Michigan is now the eighth largest wine grape growing state. The grapes we grow really have to like Michigan weather, no matter what happens. Right now we’ve got room to improve.

Paolo Sabbatini is with Michigan State University, and his mission is to help grapes thrive in Michigan.

"Every 10 years, you will get three years that will be very, very challenging. So, 30 percent of the time you are going to have problems in Michigan growing grapes or producing quality wines."

In March 2012, temperatures spiked at 80 degrees then plummeted with a series of hard freezes. Later in the season, a drought added to the devastation for almost all of Michigan’s fruit crops.
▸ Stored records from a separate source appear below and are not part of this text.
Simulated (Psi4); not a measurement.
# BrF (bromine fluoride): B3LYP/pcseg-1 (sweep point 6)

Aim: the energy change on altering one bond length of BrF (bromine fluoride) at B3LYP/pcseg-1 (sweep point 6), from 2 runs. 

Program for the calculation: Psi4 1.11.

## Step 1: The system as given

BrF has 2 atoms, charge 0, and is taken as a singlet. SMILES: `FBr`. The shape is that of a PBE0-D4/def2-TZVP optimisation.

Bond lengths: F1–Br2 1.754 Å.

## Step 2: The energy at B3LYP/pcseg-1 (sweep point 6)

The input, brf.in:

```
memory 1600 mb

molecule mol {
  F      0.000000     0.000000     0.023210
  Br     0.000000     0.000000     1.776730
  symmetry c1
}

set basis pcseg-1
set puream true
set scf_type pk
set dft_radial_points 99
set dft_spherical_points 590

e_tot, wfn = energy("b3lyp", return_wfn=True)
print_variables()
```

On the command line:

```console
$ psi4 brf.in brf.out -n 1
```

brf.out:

But Sabbatini says that crazy weather actually created terrific wine grapes.

"That’s the reason why the 2012 vintage will be one of the most important vintages that people will remember for the quality of our wines that winemakers are producing now and will be on the market soon."

He says the early weather didn’t bother wine grapes, since they start growing later, and the drought actually allowed flavors to intensify in the grapes.

So far this year, Sabbatini says we’ve had a more typical start to the season.

But he’s researching other ways to help winemakers succeed. He's exploring about 50 different varieties from regions in France, Italy, and Spain. He thinks they may do very well in Michigan’s climate.

He says growers are doing a couple of things to minimize the impact of Michigan’s rainy season. He says vineyards now plant cover crops to compete for water. That ensures vines don’t absorb too much moisture.

Another tactic he’s researching is leaf pinching. Grape growers pinch leaves to allow proper airflow and sun to reach grape clusters. This minimizes a fungus that can damage the berries.

Lee Lutes is head winemaker of Black Star Farms in Suttons Bay, Michigan. He says Sabbatini has suggested an Italian technique of partially drying the grapes to concentrate flavors.

It creates a wine called passito.

"It has a nice balance of alcohol and sometimes a little bit of an earthy, spicy element to it that’s pretty interesting. But it’s not really something that’s being done much in the U.S. at all."

Lutes sees a lot of potential in a new hybrid variety called the Marquette.

It was developed in Minnesota and combines the heartiness of wild red grapes with robust flavor and larger berries.

"It has great color. The key to it is that it’s very winter hearty and it tends to ripen in a short period of time."

Most of Michigan's wine grapes grow within 25 miles of Lake Michigan.

MSU’s Paolo Sabbatini says that "lake effect" protects the vines from snow in winter. It also retards bud break in spring - that helps avoid frost damage - and it extends the growing season by up to four weeks.

"When the grapes are going through the ripening process with these kinds of temperatures, especially the cool nights and the low temperatures in the fall, they maintain distinctive characters in the fruit that’s reflected in the wines."

Sabbatini says there’s room for Michigan’s wine industry to expand even more. He’s looking at some hybrid varieties that he says could allow grape growing in the Upper Peninsula to expand significantly.